I truly appreciate Protestant and evangelical writers who bring some thought-provoking ideas to the table. From Scot McKnight to Jamie Smith to N.T. Wright to Daniel Kirk to Roger Olson. They all are a great read.
Another such theologian is Peter Leithart. I don’t get to read him as often as others, but his blog can be found at First Things. He recently wrote a guest piece at The Evangelical Pulpit and it’s entitled, “No Sacraments, No Protestantism.”
I’ll let you check out the full piece, but suffice it to say, I expect the article to push some theological buttons in regards to water baptism theology for most Protestant evangelicals. However, his whole thesis is about Protestants speaking more biblically about baptism. He remarks:
If we’re Protestants, we want to be biblical. And if we’re biblical we have to say things like “you were washed, sanctified, and justified in the Name of Jesus” and “in your baptism you died with Christ, and whoever dies is justified from sin.” Because that’s what the Bible says.

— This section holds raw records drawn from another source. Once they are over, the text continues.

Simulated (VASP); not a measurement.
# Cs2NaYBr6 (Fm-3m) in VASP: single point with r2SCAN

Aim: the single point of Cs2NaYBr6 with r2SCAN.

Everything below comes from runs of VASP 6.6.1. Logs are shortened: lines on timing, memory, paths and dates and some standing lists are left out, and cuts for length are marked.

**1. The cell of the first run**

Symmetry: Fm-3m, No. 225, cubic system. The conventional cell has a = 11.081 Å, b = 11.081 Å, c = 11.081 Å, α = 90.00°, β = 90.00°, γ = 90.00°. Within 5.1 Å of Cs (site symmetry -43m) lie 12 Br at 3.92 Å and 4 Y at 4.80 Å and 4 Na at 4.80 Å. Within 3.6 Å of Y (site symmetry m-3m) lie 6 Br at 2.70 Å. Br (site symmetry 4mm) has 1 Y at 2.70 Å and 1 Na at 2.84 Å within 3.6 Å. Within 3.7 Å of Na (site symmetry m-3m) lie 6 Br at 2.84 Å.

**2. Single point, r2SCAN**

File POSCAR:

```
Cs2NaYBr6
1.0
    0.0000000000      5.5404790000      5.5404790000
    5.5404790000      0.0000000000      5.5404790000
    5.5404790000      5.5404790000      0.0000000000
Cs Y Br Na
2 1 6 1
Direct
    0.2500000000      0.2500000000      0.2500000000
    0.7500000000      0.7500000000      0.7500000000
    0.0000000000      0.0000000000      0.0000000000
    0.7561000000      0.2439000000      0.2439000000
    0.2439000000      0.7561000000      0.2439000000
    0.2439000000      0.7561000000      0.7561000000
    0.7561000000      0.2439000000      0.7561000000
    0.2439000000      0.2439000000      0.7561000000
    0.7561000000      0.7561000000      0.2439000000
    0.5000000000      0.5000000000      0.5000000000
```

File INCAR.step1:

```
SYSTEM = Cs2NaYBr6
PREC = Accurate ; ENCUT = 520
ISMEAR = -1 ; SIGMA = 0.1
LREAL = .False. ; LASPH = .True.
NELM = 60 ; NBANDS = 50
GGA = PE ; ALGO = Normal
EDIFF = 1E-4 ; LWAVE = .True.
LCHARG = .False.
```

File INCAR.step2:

That’s the problem of systematic theology – certain passages are considered over and above other passages, pretty much trumping other very clear teaching in Scripture. So, while Protestants champion Paul’s call of justification by faith alone (normally through a post-Reformation, western lens rather than via a first century, Jewish lens), we easily forget important passages like Acts 2:38; Rom 6:1-4; Col 2:11-12; 2 Pet 3:21. Chew on those for an evenings, or a month.
Or, perhaps we know they are there, but we aren’t sure what to do with them, since we believe in justification by faith alone. They are what Scot McKnight calls blue parakeet passages – they aren’t so easily caged.
You see, that’s the thing – we Protestants don’t like anything that might sound like faith + works = salvation. That’s fine. But the most important thing to digest is that water baptism has never been a work of man. It’s always been a work of God. Yes, there is a response from human beings. But what act of God doesn’t call for a response, centered in faith in God (not faith in faith)? But all sacramental acts (or “ordinances”) are centered as acts of God – especially water baptism and the Lord’s table. Paul himself calls baptism a “powerful working of God” (Col 2:11-12).
And another big problem we have as Protestant evangelicals is that baptism is seen as some kind of individual and personal act alone. “I personally decided to walk the aisle and come to Jesus. I am personally deciding to get into the waters of baptism.” There’s no recognition of a body, a community here – ala 1 Cor 12:13. But that’s a side point to Leithart’s bone to pick.
Leithart goes on to say:
If baptism is not a public declaration of justification, where and when does that public declaration take place? Is it ever heard on earth? Is it ever spoken to me in particular? Can I hear it anywhere except in my heart? If I only hear the declaration of justification in my heart, how can I be sure I’m not hearing things? To be sure we’re right with God, we need some sign from Him, and it has to be a sign to me. We might wish for some other sign, but the sign that Paul talks about is water. (italics his own)
In all, as Leithart, I long for the Protestant evangelical branch of Christ’s church to rethink it’s speaking of baptism. And not just rethink it’s vocabulary, but also it’s beliefs around the work of God as seen in baptism.